Instead, we take stock. Do our neighbors need food right now? What about shelter? Can we comfort a crying child so their parents can comb through the mess that used to be their home, dazedly looking for anything to salvage?
Can we lend a cellphone so a family can reach out to anxious loved ones to say, "We're still here"?
Can we just listen to someone incoherent, grappling with the terror of what they just experienced and a lack of clarity on what to do first?
Yes, we can and yes, we do. And our generosity doesn't stop there -- if the neighbors are OK then the first responders are exhausted, and would appreciate food, water and maybe a place to sit down and regroup.
Like Chris Pritchett, who along with his wife and two sons all on bicycles, pulled a wagon down Nutmeg Lane in Naperville Sunday night, passing out doughnuts to first responders. "We're so fortunate," Pritchett said.
How do we grow people like this? Here's hoping we never run out of them.

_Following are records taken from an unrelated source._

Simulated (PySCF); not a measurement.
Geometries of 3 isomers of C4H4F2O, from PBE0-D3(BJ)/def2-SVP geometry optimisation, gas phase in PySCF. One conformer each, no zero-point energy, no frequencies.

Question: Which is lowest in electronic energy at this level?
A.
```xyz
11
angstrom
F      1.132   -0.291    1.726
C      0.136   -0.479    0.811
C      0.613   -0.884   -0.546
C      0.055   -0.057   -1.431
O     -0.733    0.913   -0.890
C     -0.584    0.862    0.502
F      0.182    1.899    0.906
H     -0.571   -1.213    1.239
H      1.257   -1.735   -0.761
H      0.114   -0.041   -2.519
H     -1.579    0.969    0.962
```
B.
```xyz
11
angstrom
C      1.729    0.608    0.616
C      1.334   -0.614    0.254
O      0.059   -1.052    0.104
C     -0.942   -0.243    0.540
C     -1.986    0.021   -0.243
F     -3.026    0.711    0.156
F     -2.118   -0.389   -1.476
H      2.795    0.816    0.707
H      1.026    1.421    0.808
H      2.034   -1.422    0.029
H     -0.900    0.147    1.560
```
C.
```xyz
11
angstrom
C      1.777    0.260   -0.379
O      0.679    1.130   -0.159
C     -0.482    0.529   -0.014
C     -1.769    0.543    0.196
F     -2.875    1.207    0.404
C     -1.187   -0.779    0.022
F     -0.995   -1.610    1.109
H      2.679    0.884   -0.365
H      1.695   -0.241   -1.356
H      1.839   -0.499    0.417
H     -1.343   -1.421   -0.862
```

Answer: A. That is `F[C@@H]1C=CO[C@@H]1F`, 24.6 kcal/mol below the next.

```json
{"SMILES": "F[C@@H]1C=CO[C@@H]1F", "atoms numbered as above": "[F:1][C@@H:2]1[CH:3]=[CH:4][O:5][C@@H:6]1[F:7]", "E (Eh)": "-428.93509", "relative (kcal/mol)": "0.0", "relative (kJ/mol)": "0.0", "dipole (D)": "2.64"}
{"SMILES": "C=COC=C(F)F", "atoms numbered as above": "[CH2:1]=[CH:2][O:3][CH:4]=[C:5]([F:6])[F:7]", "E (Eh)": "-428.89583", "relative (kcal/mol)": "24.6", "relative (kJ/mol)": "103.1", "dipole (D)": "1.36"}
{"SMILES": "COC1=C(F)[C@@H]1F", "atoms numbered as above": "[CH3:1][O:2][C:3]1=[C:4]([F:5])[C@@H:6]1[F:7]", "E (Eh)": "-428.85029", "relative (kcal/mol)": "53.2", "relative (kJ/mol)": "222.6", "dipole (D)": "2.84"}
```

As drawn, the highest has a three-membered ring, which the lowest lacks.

"The generosity of our community has not gone unnoticed," said Naperville Mayor Steve Chirico.
On a normal day, no one thinks, "I'm going to be a hero today." You are minding your own business when in a split second the world turns upside down. And suddenly there you are, driving doughnuts up your street, or helping someone search for the family photo albums beneath the rubble. It's who we are.